From: Dave Chinner <david@fromorbit.com>
To: Brian Foster <bfoster@redhat.com>
Cc: linux-xfs@vger.kernel.org, Christoph Hellwig <hch@infradead.org>
Subject: Re: Some questions about per-ag metadata space reservations...
Date: Fri, 15 Sep 2017 11:03:22 +1000 [thread overview]
Message-ID: <20170915010322.GZ17782@dastard> (raw)
In-Reply-To: <20170911132608.GC9135@bfoster.bfoster>
On Mon, Sep 11, 2017 at 09:26:08AM -0400, Brian Foster wrote:
> On Sat, Sep 09, 2017 at 10:25:43AM +1000, Dave Chinner wrote:
> > On Fri, Sep 08, 2017 at 09:33:54AM -0400, Brian Foster wrote:
> > > If that is the case, then it does seem that dynamic reservation based on
> > > current usage could be a solution in-theory. I.e., basing the
> > > reservation on usage effectively bases it against "real" space, whether
> > > the underlying volume is thin or fully allocated. That seems do-able for
> > > the finobt (if we don't end up removing this reservation entirely) as
> > > noted above.
> >
> > The finobt case is different to rmap and reflink. finobt should only
> > require a per-operation reservation to ensure there is space in the
> > AG to create the finobt record and btree blocks. We do not need a
> > permanent, maximum sized tree reservation for this - we just need to
> > ensure all the required space is available in the one AG rather than
> > globally available before we start the allocation operation. If we
> > can do that, then the operation should (in theory) never fail with
> > ENOSPC...
> >
>
> I'm not familiar with the workload that motivated the finobt perag
> reservation stuff, but I suspect it's something that pushes an fs (or
> AG) with a ton of inodes to near ENOSPC with a very small finobt, and
> then runs a bunch of operations that populate the finobt without freeing
> up enough space in the particular AG.
That's a characteristic of a hardlink backup farm. And, in new-skool
terms, that's what a reflink- or dedupe- based backup farm will look
like, too. i.e. old backups get removed freeing up inodes, but no
data gets freed so the only new free blocks are the directory blocks
that are no longer in use...
> I suppose that could be due to
> having zero sized files (which seems pointless in practice), sparsely
> freeing inodes such that inode chunks are never freed, using the ikeep
> mount option, and/or otherwise freeing a bunch of small files that only
> free up space in other AGs before the finobt allocation demand is made.
Yup, all of those are potential issues....

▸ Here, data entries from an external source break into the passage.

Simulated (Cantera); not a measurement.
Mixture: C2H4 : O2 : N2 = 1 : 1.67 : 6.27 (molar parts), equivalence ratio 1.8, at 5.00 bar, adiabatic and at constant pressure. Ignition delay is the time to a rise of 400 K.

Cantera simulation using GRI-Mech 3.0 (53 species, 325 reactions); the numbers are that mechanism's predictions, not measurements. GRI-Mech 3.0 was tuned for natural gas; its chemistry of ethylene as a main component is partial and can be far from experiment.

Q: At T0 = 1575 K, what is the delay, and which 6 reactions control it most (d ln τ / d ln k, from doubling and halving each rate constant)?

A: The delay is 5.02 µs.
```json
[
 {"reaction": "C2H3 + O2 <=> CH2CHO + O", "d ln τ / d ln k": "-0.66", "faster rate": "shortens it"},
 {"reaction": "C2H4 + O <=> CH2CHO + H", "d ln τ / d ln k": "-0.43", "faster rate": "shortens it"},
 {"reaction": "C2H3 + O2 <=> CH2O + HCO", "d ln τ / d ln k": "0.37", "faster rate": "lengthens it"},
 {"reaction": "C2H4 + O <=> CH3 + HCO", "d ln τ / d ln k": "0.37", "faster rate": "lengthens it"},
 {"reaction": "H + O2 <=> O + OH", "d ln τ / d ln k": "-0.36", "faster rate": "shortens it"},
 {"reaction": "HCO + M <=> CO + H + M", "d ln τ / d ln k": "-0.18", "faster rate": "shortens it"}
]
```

> The larger point is that we don't really know much of anything to try
> and at least reason about what the original problem could have been, but
> it seems plausible to create the ENOSPC condition if one tried hard
> enough.
*nod*. i.e. if you're not freeing data, then unlinking dataless
inodes may not succeed at ENOSPC. I think we can do better than what
we currently do, though. e.g. we can simply dump them on the
unlinked list and process them when there is free space to
create the necessary finobt btree blocks to index them rather than
as soon as the last VFS reference goes away (i.e. background
inode freeing).
> > As for rmap and refcountbt reservations, they have to have space to
> > allow rmap and CoW operations to succeed when no user data is
> > modified, and to allow metadata allocations to run without needing
> > to update every transaction reservation to take into account all the
> > rmapbt updates that are necessary. These can be many and span
> > multiple AGs (think badly fragmented directory blocks) and so the
> > worst case reservation is /huge/ and made upfront worst-case
> > reservations for rmap/reflink DOA.
> >
> > So we avoided this entire problem by ensuring we always have space for
> > the rmap/refcount metadata; using 1-2% of disk space permanently
> > was considered a valid trade off for the simplicity of
> > implementation. That's what the per-ag reservations implement and
> > we even added on-disk metadata in the AGF to make this reservation
> > process low overhead.
> >
> > This was all "it seems like the best compromise" design. We
> > based it on the existing reserve pool behaviour because it was easy
> > to do. Now that I'm trying to use these filesystems in anger, I'm
> > tripping over the problems as a result of this choice to base the
> > per ag metadata reservations on the reserve pool behaviour.
> >
>
> Got it. FWIW, what I was handwaving about sounds like more of a
> compromise between what we do now (worst case res, user visible) and
> what it sounds like you're working towards (worst case res, user
> invisible). By that I mean that I've been thinking about the problem
> more from the angle of whether we can avoid the worst case reservation.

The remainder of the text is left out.